Trailing stop-loss is a stop-loss that does not have a fixed stop-loss position. Once you enter a position regular stop-loss has a fixed position and does not move with the price action, while trailing stop-loss will. Learn more about regular stop-loss here.
Trailing stop-loss is a great way to increase your profits by being able to catch waves. Rather than having a fixed exit target trailing stop-loss raises the stop-loss with the price action meaning that the stop-loss will always be just under the current price. Once the upwards trend reverses and the stop-loss is now directly under the current price.
With trailing stop-loss, you do not use a take profit because the price action could go upwards multiple percent at a time with the stop-loss following right behind the price action.

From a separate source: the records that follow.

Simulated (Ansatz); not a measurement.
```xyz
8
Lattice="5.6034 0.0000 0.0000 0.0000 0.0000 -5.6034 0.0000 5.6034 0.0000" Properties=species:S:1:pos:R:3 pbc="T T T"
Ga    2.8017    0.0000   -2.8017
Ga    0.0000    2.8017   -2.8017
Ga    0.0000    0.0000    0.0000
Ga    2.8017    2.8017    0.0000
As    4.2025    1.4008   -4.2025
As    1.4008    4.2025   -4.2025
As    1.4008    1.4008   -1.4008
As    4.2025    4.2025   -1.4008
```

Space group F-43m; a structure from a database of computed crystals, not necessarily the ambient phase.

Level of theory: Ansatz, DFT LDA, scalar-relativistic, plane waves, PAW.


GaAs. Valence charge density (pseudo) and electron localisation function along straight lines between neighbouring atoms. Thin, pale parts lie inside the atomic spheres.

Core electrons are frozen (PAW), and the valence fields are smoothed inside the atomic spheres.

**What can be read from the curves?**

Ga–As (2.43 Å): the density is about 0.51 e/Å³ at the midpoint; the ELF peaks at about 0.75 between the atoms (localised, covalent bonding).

For example, your trailing stop-loss is set to be 1%, which means if your position falls by 1% you will exit the position, this is true for both trailing stop-loss and regular stop-loss. If the price goes up the trailing stop-loss will follow the price action placing the new stop-loss always 1% under the current price so that it catches the trend and exits once the trend is over because the new price will reverse into the stop-loss sooner or later. Regular stop-loss does not move unless moved by hand/program.
Image source: PatternsWizard
As you can see trailing stop-loss is a very powerful tool that can help you increase your profits by locking in profits gained and allowing you to ride out green waves.